A Weird Fantasy from the mind of Will Rogers
25 November 2005 | by bkoganbingSee all my reviews

There's a famous story about President Herbert C. Hoover meeting Rudy Vallee during the midst of his term which as we know coincided with the Great Depression. Hoover supposedly said to Vallee it would be great if he could sing some hit song that would make people forget their troubles, economic and otherwise.

Well maybe that story got back to the ears of Will Rogers because he was the one who came up with the idea of a Cabinet position for Secretary of Amusement. Maybe Rogers had himself in mind for the job, he was sure doing it unofficially.

Fox was Rogers's home studio, but he makes no appearance here. Instead the president of the United States hires Warner Baxter for that job.

Baxter essentially reprises his role of Julian Marsh the driven director from 42nd Street. I guess the money from that hit show didn't last long for Baxter so he's got this job.

But can you imagine; instead of trying to get financial backers for a show, Baxter goes before a Congressional committee for an appropriation? I'm not sure which is a worse ordeal.

So the movie is Baxter trying to find a talent enough for a big extravaganza that will do what Herbert Hoover wanted from only one song.

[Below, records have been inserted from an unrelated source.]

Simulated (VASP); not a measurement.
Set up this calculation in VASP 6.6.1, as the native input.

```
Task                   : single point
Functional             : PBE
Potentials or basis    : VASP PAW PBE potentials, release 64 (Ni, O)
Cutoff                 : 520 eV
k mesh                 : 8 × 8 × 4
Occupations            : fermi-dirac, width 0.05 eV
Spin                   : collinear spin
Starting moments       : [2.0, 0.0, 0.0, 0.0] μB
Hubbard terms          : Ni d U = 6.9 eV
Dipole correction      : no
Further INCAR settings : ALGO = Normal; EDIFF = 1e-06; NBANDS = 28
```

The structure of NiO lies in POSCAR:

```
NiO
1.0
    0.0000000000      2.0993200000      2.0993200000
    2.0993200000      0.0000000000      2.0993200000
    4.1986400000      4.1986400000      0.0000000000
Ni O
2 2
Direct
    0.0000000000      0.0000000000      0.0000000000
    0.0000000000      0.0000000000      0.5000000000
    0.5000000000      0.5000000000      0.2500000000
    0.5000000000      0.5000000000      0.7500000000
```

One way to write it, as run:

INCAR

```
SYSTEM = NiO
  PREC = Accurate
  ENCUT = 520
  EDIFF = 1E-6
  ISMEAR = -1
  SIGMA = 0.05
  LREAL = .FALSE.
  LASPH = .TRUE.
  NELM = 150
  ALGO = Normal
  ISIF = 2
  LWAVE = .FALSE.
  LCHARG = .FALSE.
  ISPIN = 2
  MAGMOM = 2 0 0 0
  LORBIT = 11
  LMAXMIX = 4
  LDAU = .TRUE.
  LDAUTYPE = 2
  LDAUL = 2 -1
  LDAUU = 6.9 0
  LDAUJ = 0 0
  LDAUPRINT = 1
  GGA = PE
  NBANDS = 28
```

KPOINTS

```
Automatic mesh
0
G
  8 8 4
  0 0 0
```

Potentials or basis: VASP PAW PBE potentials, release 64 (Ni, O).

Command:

Stand Up and Cheer survives today because of the appearance of Shirley Temple, on her way to becoming the movies' biggest box office attraction of the decade. She only does one number here, with hoofer James Dunn as her father. But it's one of her biggest, Baby Take a Bow.

If it weren't for Shirley, the film would have been a curious forgotten relic of some very tough times. Still it's worth watching for more than just Shirley Temple.